Tuesday, November 6, 2007

Gates of Mitzvah: A Guide to the Jewish Lifecycle

Edited by Simeon J. Maslin

My introduction to Mitzvot.  They don't talk about mitzvot in Christianity.  You have commandments, but they aren't analogous.  Mitzvot are commandments, in that they are guidelines for life that come from a commander, but there's something more than that.  They're associated with blessings, and are meant to be a joy to perform.  Some are rituals tied to major life events, but others are about ethical living.

Events that have mitzvot are: birth of a child, education, marriage, and death/mourning.
The Bar (or Bat) Mitzvah is considered part of a child's religious education.  Keeping kosher is a mitzvah, but it's kind of a gray area.  It's not a lifecycle mitzvah, but it's not really an ethical one, either.
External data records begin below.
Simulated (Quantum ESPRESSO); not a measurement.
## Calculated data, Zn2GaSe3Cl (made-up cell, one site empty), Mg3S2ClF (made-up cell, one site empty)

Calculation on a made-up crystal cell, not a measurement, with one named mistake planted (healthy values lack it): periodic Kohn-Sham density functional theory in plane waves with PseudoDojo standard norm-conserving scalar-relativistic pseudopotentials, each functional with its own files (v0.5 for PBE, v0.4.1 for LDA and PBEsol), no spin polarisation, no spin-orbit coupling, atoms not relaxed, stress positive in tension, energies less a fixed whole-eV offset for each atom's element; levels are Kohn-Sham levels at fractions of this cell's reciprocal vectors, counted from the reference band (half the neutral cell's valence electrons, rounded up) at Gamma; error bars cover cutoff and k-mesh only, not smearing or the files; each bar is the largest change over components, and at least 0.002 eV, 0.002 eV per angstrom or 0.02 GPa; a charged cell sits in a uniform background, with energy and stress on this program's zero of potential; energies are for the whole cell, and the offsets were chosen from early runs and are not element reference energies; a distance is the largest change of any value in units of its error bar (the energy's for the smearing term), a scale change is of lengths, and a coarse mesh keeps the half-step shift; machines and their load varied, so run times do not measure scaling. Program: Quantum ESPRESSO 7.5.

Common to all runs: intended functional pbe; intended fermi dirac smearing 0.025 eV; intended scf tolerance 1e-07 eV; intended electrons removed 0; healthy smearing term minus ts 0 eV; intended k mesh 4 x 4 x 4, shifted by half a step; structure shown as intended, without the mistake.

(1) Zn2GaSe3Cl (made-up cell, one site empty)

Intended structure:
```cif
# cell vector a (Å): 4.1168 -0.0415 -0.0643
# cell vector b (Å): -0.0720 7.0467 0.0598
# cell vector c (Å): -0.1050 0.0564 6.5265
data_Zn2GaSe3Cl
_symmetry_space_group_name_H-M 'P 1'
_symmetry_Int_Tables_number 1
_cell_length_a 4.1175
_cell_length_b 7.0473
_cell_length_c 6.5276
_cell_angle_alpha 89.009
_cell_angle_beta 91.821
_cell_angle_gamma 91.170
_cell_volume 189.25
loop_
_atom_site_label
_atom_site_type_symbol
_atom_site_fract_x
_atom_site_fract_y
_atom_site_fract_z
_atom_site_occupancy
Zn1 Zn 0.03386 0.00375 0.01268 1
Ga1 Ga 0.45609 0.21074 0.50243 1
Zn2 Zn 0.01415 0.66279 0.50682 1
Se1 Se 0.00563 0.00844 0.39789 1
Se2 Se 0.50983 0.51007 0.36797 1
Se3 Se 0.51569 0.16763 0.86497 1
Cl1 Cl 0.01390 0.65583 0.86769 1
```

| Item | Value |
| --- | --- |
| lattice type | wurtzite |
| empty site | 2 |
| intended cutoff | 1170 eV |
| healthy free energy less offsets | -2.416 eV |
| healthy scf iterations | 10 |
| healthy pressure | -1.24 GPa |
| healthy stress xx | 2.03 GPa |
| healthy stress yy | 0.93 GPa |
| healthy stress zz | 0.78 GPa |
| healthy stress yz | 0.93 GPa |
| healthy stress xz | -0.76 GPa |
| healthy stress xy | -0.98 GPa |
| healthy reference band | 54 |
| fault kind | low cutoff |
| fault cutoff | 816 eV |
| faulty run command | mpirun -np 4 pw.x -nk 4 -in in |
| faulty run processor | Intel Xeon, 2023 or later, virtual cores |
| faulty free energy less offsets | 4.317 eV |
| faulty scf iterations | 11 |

In Reform Judaism, it is more important to observe the ethical mitzvot than the ritualistic mitzvot.  This is in accordance with the idea that God is more concerned with how we live in practice than in how we live in show.  The intention is where the value lies.
There are a couple of essays on how to make mitzvah relevant in modern life.  The Reform movement believes that there is some freedom to choose which mitzvot to observe, because according to Isaiah and Micah, God is not satisfied by mechanical, empty-minded worship.  He wants his people to exercise their free will and choose to worship.  When viewed through this lens, some traditional mitzvot lose their power.